My home patch has been frustratingly quiet. With reports of many migrants on the coast, particularly Whinchats, I've set off on a circuit of the marshes hoping each time to see some sign of autumn migration. Last year we had Whinchat and Wheatear; this year, so far, precisely nothing. There've even been 6 Whinchats just up the valley at Claxton for heaven's sake, surely one could have stopped here!
My efforts to see Wryneck had also been failing. My first attempt was at Yarmouth Cemetery about 10 days ago. I arrived in the mid-afternoon to be told it had flown in to a bush and had not been seen again. Despite much searching by me and another birder, we failed to locate it but at least I found myself a dapper Pied Flycatcher, my first of the autumn, so the visit was not in vain.

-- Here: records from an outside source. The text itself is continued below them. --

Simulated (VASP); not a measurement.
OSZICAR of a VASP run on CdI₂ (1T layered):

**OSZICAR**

My birding activities the following weekend were restricted to a 4 hour window on Saturday afternoon due to work and sporting commitments (my daughter doing the sporting bit in Letchworth, me being the taxi) so my husband and I elected to visit Winterton hoping for Wryneck and Greenish Warbler. Arriving just north of the totem pole we found one birder staring at a dense clump of bushes. Sure enough, the Wryneck had been showing well on the short Winterton turf but had flown into a bush and disappeared. Despite searching hard for 45 minutes, there was no sign of the Wryneck, or of any other birds for that matter, so with limited time we gave up and turned southwards hoping the Greenish Warbler would be more obliging.
The warbler had been quite elusive at times and a small crowd of birders was gathered by the "Valley" waiting for it to reappear. Fortunately we had timed it right and didn't have long to wait as I noticed a small bird flick into the back of a willow and then pop out in the open on the front of the tree. It performed beautifully, flitting back and forth from the willow to a huge buddleia, constantly flicking its wings.
Sunday was spent with my daughter at Letchworths annual Duck'n'Dash, nothing to do with birds, but an aquathlon ie a biathlon composed of a 600m swim followed by a 6km run. My daughter was competing as the swimmer in a relay team, the other half of which was my friend and fellow birder James Walsh doing the running bit. Considering that they were essentially a Junior + Veteran team, they came a very creditable close 3rd against Adult+Adult teams.
During this week, I had time for an hour or so's birding back at Great Yarmouth Cemetery. Whinchats were posing here using gravestones for lookouts, another Pied Flycatcher hunted insects above them and I was pleased to catch up with a classically tail-quivering Redstart.
Yesterday, I was tied up yet again, this time for a wedding but finally managed to get out to Kessingland this afternoon where 2 Werynecks had been reported.
This time, I arrived to find a group of birders watching a Wryneck feeding distantly at the base of a bracken covered ridge. I could see where the bird was through bins but this was definitely a scope job at this range and in the short time it took me to put my scope up, the bird had been flushed by dog walkers and I was just in time to glimpse the Wryneck through my scope as it shot over the ridge into the bracken. The other birders left and I moved forward to a better position but it was an anxious wait before the Wryneck popped back into view on the grass. Focusing my scope on this bird I was stunned to see another Wryneck drop in next to it. I had two Wrynecks side by side in one scope view, simply breathtaking! One Wryneck quickly hopped off out of view but the other was very showy. After walking to Beach Farm and back, where I saw one each of Pied and Spotted Flycatcher, one of the Wrynecks was perched in full view on a bramble patch on my return.
This evening back at home, a final walk around the marshes at last gave me a patch year tick for September, not a hoped for Whinchat but a Tufted Duck, a bird I haven't seen here for 14 years! Even on a small regularly watched patch, birds can always surprise you.